Tianqi, which owns around a quarter of Chilean lithium producer SQM, processes spodumene, a mineral mined for its lithium content, into chemicals such as lithium carbonate and lithium hydroxide that are used in electric vehicle batteries.

Lithium carbonate prices in China, as assessed by Asian Metal, have fallen around 28% year-to-date to 49,500 yuan a tonne amid oversupply. Prices were around 150 000 yuan a tonne in early 2018.

Chengdu-based Tianqi reported a net loss of 53.9-million yuan for July-September 2019, versus net profit of 379.7-million yuan a year earlier and 82.1-million yuan in the second quarter.

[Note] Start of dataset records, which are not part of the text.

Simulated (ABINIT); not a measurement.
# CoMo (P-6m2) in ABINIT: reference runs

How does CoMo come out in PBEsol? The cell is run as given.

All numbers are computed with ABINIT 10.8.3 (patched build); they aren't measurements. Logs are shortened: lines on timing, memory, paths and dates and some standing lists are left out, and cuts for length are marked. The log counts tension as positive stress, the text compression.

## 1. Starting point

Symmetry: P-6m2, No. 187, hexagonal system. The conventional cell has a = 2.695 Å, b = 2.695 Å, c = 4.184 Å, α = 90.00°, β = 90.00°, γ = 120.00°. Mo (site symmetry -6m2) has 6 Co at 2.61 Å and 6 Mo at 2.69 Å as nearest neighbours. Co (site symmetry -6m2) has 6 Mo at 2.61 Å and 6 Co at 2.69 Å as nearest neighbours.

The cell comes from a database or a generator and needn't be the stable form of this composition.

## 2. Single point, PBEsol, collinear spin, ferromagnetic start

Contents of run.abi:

The result, published in a filing to the Shenzhen stock exchange on Tuesday, is Tianqi's first quarterly loss since the first quarter of 2014, according to Refinitiv Eikon data. In the first nine months of 2019, net profits were down 91.7% year-on-year at 139.5-million yuan.

Third-quarter revenues were down 17.8% year-on-year at 1.21-billion yuan.

The company had earlier this month flagged an expected slump in nine-month profits of more than 90%.

It apologised to investors for the performance, which it blamed on a foreign exchange loss and lower than expected ore supply from its Greenbushes mine in Australia.

Tianqi's financial expenses – including those related to loans taken out to acquire the SQM stake for around $4.1-billion in 2018 – rose more than 500% year-on-year in the third quarter,

The company also said on Tuesday it had a relatively large amount of liabilities in foreign currencies. The yuan weakened by about 4% against the US dollar the third quarter.

The company now expects its full-year net profit to come in at 80-120 million yuan, implying an estimated net loss of at least 19.5 million yuan in the final quarter.